Tuesday, 22 December 2015

The Last Will And Testament Of George Tutton

The last few weeks have not all been all about unpacking boxes and the trips to the tip, there’s been family stuff including my grandmother’s 118th birthday party, a tradition that began in the year of her death, 25 years ago.  Not for the first time, this year’s gathering brought rediscovered treasure, this time in the form of my great-great-great-great-great grandfather’s will, which, like the pages torn from a bible plundered during the Bristol Riots of 1831, were found by my cousin, Pam, amongst the papers of my late uncle, Meric.

Here’s a transcript of its content:

I, George Tutton of Othery in the County of Somerset do make this my last Will. First I give & demise unto my Son Edward Tutton for his natural life all that my Orchat in Puddle lane and after his Death to my Grandson George Tutton the Son of Edward Tutton to him his heirs and asigns for ever. Allso I give unto Ann Sautell one half part of any Houshold furniture and ten Pounds to be paid by my Exetators hear in after meneted and all my Tools _ Allso I give to my Daughter Hannah Whellar the Sum of thirty Pounds to be paid by my Exeitors. Allso I give to my Daughter Bride Gent the Sum of thirty Pounds _ Allso I give to my Daughter Tammey Barrington the Sum of thirty Pounds all of Good and lawfull Money of Great Britton to be paid by my Exeitors hear in after mentioned with in twelve Month after my Decess _ Allso I give to my four Grandsons that is George Tutton Whellar George Gent George Tutton and George Tutton Son of Edward Tutton the Sum of one Ginuea to barre me to ye Grave _ Allso I give to my Grandsons George Gent and Charles Gent all my Waring appariel equally between them _ Allso I give to all my Grandchildren the Sum of one Shillinge each to be paid __________ immeadetly after my Decess_ Allso I give to my to Sons George Tutton and Thomas Tutton all those my five Acors called the Common in Sedgsmore equal between them subject to all my Legiets to sell or keep whitch they think fit _ and I do hearby appoint my to Sons Thomas and George Tutton to be my hole and sole Executrix_ In Witness hear of I set my hand and seal this third day of Aprial 1821 _ George Tutton ___________ Signed sealed published and declared by the Testator as and for his last Will and Testament in the presents of us who at his request in his presents and in the presents of each other have subscribed our names as Witness there to ___ Wm Tucker ______ Elizabeth Tucker ______ Thomas Tucker

This agrees with the Original      Willm Parfitt Depi Reg

Underneath my cousin has added our line of descent:

George Tutton b 1740 – Last Will and Testament               died 1821
Edward Tutton b 1779 – died 1856
George Tutton b 1803 – died 1867  bap St Michael, Othery
Charles Tutton b 1835 – died 1921
Fanny Tutton b 1870 – died 1948
William (Jack) John Hill b 1896 – died 1953

What delights me, though, is not so much the content, though his bequests – and the way they’ve been recorded – are beguiling.  It is the revelation that he and his family lived in Othery, one of my favourite places on the Levels.

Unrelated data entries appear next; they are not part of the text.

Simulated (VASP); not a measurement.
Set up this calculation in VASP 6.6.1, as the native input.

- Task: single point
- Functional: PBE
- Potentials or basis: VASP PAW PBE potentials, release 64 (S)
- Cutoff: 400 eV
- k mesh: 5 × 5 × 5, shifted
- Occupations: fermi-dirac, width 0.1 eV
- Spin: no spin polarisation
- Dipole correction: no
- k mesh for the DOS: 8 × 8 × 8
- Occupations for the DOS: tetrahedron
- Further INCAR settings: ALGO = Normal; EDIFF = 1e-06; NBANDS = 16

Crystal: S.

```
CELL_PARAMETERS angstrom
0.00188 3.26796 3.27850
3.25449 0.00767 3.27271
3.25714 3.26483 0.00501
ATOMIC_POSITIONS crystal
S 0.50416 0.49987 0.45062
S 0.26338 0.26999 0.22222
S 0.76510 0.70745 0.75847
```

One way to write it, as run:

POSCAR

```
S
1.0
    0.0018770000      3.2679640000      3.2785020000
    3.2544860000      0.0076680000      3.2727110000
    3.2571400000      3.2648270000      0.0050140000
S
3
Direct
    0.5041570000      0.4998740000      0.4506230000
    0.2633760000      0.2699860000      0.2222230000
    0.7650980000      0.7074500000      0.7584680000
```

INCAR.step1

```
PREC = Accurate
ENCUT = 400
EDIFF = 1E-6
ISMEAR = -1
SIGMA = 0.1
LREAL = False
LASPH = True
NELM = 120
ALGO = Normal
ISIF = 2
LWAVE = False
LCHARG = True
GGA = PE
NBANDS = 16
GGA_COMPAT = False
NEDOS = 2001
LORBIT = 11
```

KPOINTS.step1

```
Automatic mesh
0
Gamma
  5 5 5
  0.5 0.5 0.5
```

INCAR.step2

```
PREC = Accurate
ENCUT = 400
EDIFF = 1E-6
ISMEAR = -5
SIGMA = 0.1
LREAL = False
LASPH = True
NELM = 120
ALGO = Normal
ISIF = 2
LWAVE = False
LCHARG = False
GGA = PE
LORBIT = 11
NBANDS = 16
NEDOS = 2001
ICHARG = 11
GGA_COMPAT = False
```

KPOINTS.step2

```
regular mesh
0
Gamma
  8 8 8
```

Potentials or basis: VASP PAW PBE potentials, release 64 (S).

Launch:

I visited Othery in 2008, while researching places associated with the Pitchfork Rebellion of 1658.  Mostly, it's the name I love. The suffix Y means island and is found in other place names round here, like Muchelney and Athelney. This harks back to when the Levels were the Summerlands and flooded every winter.  The 'Other' bit is presumably a stop-gap appellation that stuck:  ‘oh, you know, that other bloody island'. There might even be a hint of 'they eat their babies there, they do' about it.  

During my visit, I went into St Michael’s Church – again, the dedication points to the rise in the height of the land – and noticed the fine Green Man with his tongue sticking out, and the sculpture of the Archangel Michael himself, saving a bird’s nest from the dragon’s clutches. What I didn’t know is that George Tutton’s grandson, another George and my great-great-great grandfather, had been baptised there in 1803 – and that when George the Elder had been born there, 60-odd years earlier – the carnage of Pitchfork Rebellion would still have been within living memory.

I'm going to have to go back now, with fresh eyes, knowing that this landscape that's enthralled me so long is part of me.